Session Three: Sequences, Iteration and String Formatting¶

Review/Questions¶

Review of Previous Session¶

Functions
Booleans
Modules

Corrections¶

line breaks don’t end a block
squirrel party example
unicode hello world
stepping through code
linter

Course Logistics¶

Attendance, grades, and homework due dates on Canvas
Course Notes
Use of Slack

Survey Feedback¶

Homework Review¶

Any questions that are nagging?

Sequences¶

Ordered collections of objects

What is a Sequence?¶

Remember Duck Typing? A sequence can be considered as anything that supports at least these operations:

Indexing
Slicing
Membership
Concatenation
Length
Iteration

Sequence Types¶

There are seven builtin types in Python that are sequences:

strings
Unicode strings
lists
tuples
bytearrays
buffers
array.arrays
xrange objects (almost)

For this class, you won’t see much beyond the string types, lists, tuples – the rest are pretty special purpose.

But what we say today applies to all sequences (with minor caveats)

Indexing¶

Items in a sequence may be looked up by index using the subscription operator: []

Indexing in Python always starts at zero.

In [98]: s = u"this is a string"
In [99]: s[0]
Out[99]: u't'
In [100]: s[5]
Out[100]: u'i'

You can use negative indexes to count from the end:

In [105]: s = u"this is a string"
In [106]: s[-1]
Out[106]: u'g'
In [107]: s[-6]
Out[107]: u's'

Indexing beyond the end of a sequence causes an IndexError:

In [4]: s = [0, 1, 2, 3]
In [5]: s[4]
---------------------------------------------------------------------------
IndexError                                Traceback (most recent call last)
<ipython-input-5-42efaba84d8b> in <module>()
----> 1 s[4]

IndexError: list index out of range

Slicing¶

Slicing a sequence creates a new sequence with a range of objects from the original sequence.

It also uses the subscription operator ([]), but with a twist.
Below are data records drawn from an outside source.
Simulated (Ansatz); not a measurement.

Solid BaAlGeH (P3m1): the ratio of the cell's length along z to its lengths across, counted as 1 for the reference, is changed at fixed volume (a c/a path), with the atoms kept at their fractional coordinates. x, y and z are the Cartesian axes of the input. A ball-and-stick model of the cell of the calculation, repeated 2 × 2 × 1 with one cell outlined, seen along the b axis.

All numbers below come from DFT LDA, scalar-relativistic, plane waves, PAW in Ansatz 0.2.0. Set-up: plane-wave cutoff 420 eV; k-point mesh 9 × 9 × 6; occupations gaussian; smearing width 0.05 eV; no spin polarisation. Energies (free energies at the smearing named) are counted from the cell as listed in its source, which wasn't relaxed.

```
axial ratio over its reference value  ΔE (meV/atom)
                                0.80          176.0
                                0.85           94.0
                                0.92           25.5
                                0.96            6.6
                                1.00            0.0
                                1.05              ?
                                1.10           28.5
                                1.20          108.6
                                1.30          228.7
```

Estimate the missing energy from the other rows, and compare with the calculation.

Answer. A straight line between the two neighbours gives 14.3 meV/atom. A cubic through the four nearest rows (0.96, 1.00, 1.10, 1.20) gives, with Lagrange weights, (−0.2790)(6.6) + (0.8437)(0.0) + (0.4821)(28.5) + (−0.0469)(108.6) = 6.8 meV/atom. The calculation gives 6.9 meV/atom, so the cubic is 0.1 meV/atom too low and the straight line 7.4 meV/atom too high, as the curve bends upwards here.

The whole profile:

sequence[start:finish] returns all sequence[i] for which start <= i < finish:

In [121]: s = u"a bunch of words"
In [122]: s[2]
Out[122]: u'b'
In [123]: s[6]
Out[123]: u'h'
In [124]: s[2:6]
Out[124]: u'bunc'
In [125]: s[2:7]
Out[125]: u'bunch'

Think of the indexes as pointing to the spaces between the items:

  a       b   u   n   c   h       o   f
|   |   |   |   |   |   |   |   |   |
0   1   2   3   4   5   6   7   8   9

You do not have to provide both start and finish:

In [6]: s = u"a bunch of words"
In [7]: s[:5]
Out[7]: u'a bun'
In [8]: s[5:]
Out[8]: u'ch of words'

Either 0 or len(s) will be assumed, respectively.

You can combine this with the negative index to get the end of a sequence:

In [4]: s = u'this_could_be_a_filename.txt'
In [5]: s[:-4]
Out[5]: u'this_could_be_a_filename'
In [6]: s[-4:]
Out[6]: u'.txt'

Why start from zero?¶

Python indexing feels ‘weird’ to some folks – particularly those that don’t come with a background in the C family of languages.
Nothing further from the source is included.